Heat and a Scrooge-like drought may spike Christmas tree prices this season.
Nearly all of New Jersey is experiencing serious drought conditions. Will it cost come Christmas?
In most years, Paul May never has to irrigate the firs and spruces growing on his Burlington County Christmas tree farm.
Spring and summer rains keep them healthy and green. This summer’s unyielding drought has him pumping more water than ever before.
“Last year, I irrigated maybe one day, and that was one day in like the last six or seven years,” May, owner of Kenlin Farms in Edgewater Park, said. “It’s bad. Historically bad. All the balsam firs are dying.”
Given the cost of fuel for irrigation pumps and other inflation issues, May said customers could see more expensive trees this season along with limited supplies. The average Christmas tree cost $78 last year, according to the American Christmas Tree Association.
“Trees could be close to $100 this year,” May said.
According to the University of Nebraska-Lincoln national drought monitor, most of New Jersey is under some degree of drought between abnormal, moderate, and severe. Coastal areas of the state, including Atlantic and Cape May Counties, have seen 50% reductions in rainfall averages in the last 90 days.
“We’re on pace to have the driest summer since 1966,” said New Jersey State Climatologist David Robinson.
The drought is particularly difficult for farmers in South Jersey, where water quickly permeates the sandy soil.
“It just dries out quickly,” May said.
Summers are also getting hotter and drier in Philadelphia and South Jersey, too, Robinson said. Rutgers University found that July was the sixth-hottest since 1895. Of the 10 warmest Julys ever recorded, eight occurred since 2010.
“In Jersey, this is probably going to be the third-hottest summer of all time,” Robinson said.
Bill Exley, of Exley’s Tree Farm in Gloucester County, said the drought conditions are the worst he’s seen in a decade. He’s been able to mitigate the problem with irrigation but agreed that prices will likely rise — an issue first reported by NBC10.
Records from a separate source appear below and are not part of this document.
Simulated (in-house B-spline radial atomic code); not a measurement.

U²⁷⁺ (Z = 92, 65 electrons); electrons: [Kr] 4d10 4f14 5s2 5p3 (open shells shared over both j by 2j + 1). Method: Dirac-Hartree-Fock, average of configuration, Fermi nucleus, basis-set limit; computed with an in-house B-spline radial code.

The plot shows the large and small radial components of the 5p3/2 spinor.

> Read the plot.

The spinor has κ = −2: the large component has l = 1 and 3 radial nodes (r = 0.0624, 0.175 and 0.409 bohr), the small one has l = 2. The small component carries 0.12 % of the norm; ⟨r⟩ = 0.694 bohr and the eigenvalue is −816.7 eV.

“We’ve had to water just nonstop all summer,” he said.
In Indiana County, Pa., the “Christmas tree capital of the world,” rainfall has actually been above normal this summer. That surprised Gregg Van Horn, who farms 50 acres in Creekside, Indiana County.
“I lost 100 or so trees out of 2,000 I planted this year,” he said, which he says is reasonable. “We’ll get hot, dry weather for a long while and maybe one day of good rain. It is dry around here, but it hasn’t gotten really super dry.”
Van Horn, whose farm is about 90 minutes northeast of Pittsburgh, said he was selling trees for $60 last season.
“I can’t charge too much more than that,” he said.
Pennsylvania is one of the top suppliers of real Christmas trees in the United States, along with Oregon, North Carolina, and Michigan. New Jersey ranks below them, but the country’s first Christmas tree farm was planted near Trenton in 1901.
May and Exley said the few rain showers in South Jersey this summer have been short and sporadic. It may rain on one of Exley’s fields in Gloucester County, but not their other field, just 15 miles away.
“I’ll see storm clouds coming in,” May said, “but then it won’t rain.”